Deception Bent to Mild Acceptance in a General Spirit of Optimism About Things That Are consists of a series of digital slides, projected on a wall, a video on a monitor on the floor, and two small neon-lights, mounted on the other wall.
The slides show two adjacent tenniscourts under a tropical blue sky. On one side, the lines and net are freshly renovated, while on the other, they are dilapidated: a lumping net with a crumpled concrete floor and washed-away paint.
The silent video shows a cafe and nightclub, somewhere in a small town in Niger.
There is an empty swimming pool, disco lights hang on a ceiling in a run-down ballroom
and there is a man, who looks into the camera. His face is brimming with expectation at first–but, as the shot lingers, his expression changes and eventually he averts his gaze with modesty and slight unease.
This work marks the beginning of my interest in the transformative power of a white-cube situation over the way certain imagery is read and understood.
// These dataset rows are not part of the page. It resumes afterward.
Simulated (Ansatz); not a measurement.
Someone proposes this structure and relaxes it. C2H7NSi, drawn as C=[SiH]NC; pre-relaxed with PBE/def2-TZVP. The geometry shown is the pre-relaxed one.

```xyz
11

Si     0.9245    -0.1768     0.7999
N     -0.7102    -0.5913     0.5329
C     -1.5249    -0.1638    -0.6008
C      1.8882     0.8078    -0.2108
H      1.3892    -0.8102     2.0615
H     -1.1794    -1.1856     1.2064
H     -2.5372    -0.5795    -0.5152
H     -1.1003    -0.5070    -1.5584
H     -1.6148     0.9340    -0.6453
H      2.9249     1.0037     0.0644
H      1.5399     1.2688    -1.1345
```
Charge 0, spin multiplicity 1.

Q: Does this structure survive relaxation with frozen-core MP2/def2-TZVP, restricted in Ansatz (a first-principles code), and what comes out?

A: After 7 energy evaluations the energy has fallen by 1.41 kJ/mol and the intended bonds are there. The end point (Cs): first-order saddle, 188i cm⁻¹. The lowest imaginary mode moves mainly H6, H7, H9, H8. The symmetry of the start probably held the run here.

The images used possess a nostalgic quality, rooted partly in a tradition of representation of the Global South as a place of poverty and decay. The tennis courts breathe a faint colonial connotation and in combination with the dysfunctional nightclub and deserted bar, evoke the periphery as a place of waiting, re-action and loss.
The clean, modernist set-up, emphasised by the two neon-lights, that echo the main colours in the digital slides with their green and pink glow–contradicts that narrative, and instead frames the images as autonomous, pushing to the fore their aesthetic quality over their function as illustrations of the 'known' reality of otherness.